Quote. Einar Thomassen. Valentinian Ideas About Salvation as Transformation. 2009.

In his violent attack on the Valentinians in Book 31 of the Panarion, Bishop Epiphanius, amongst other grievances, also ridicules their views on resurrection:
They deny the resurrection of the dead, uttering some senseless fable about it not being this body that rises, but another one which comes from it and which they call “spiritual” (μὴ τὸ σῶμα τοῦτο ἀνίστασθαι, ἀλλ’ ἕτερον μὲν ἐξ αὐτοῦ, ὃ δὴ πνευματικὸν καλοῦσι). But [salvation belongs?] only to those among them who are spiritual, and to those called “psychic” –provided, that is, the psychics act justly. But those called “material”, “carnal” and “earthly” perish utterly and are in no way saved. Each substance proceeds to what emitted it: the material is given over to matter and what is carnal and earthly to the earth. (Pan. 31.7.6–7; trans. P. R. Amidon)

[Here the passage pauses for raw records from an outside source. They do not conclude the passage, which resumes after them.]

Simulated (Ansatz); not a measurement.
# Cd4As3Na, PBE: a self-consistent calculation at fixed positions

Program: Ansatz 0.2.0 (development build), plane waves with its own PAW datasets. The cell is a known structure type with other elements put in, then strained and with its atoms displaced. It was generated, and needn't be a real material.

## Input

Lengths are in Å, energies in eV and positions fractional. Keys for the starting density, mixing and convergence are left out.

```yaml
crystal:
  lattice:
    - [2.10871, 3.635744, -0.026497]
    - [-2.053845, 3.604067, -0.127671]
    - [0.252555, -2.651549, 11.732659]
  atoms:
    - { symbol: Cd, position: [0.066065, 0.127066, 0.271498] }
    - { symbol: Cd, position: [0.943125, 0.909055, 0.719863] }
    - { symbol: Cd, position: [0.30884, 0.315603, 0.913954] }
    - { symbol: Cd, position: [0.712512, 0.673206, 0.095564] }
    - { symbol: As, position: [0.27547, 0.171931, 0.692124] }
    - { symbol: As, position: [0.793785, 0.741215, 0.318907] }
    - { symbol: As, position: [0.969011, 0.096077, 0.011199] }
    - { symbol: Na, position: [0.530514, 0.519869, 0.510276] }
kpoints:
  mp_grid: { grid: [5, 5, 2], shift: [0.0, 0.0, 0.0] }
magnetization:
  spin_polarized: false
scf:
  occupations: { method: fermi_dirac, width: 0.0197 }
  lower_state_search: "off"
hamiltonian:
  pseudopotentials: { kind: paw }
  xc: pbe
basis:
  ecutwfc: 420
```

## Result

It is somewhat amusing that what Epiphanius here calls a “senseless fable” of the Valentinians in fact seems to be sound Pauline doctrine. The spiritual body that rises from the present one as a new and transformed being is precisely what Paul speaks about in 1 Cor 15:44: σπείρεται σῶμα ψυχικόν, ἐγείρεται σῶμα πνευματικόν. In other words, the Valentinians appear to have held a view of the resurrection that was more in agreement with Paul than was the doctrine professed by the heresy-hunting bishop.

Einar Thomassen. ‘Valentinian Ideas About Salvation as Transformation’. In “Ekstasis – Religious Experience from Antiquity to the Middle Ages”, 1 – ‘Metamorphoses’, p. 169. 2009.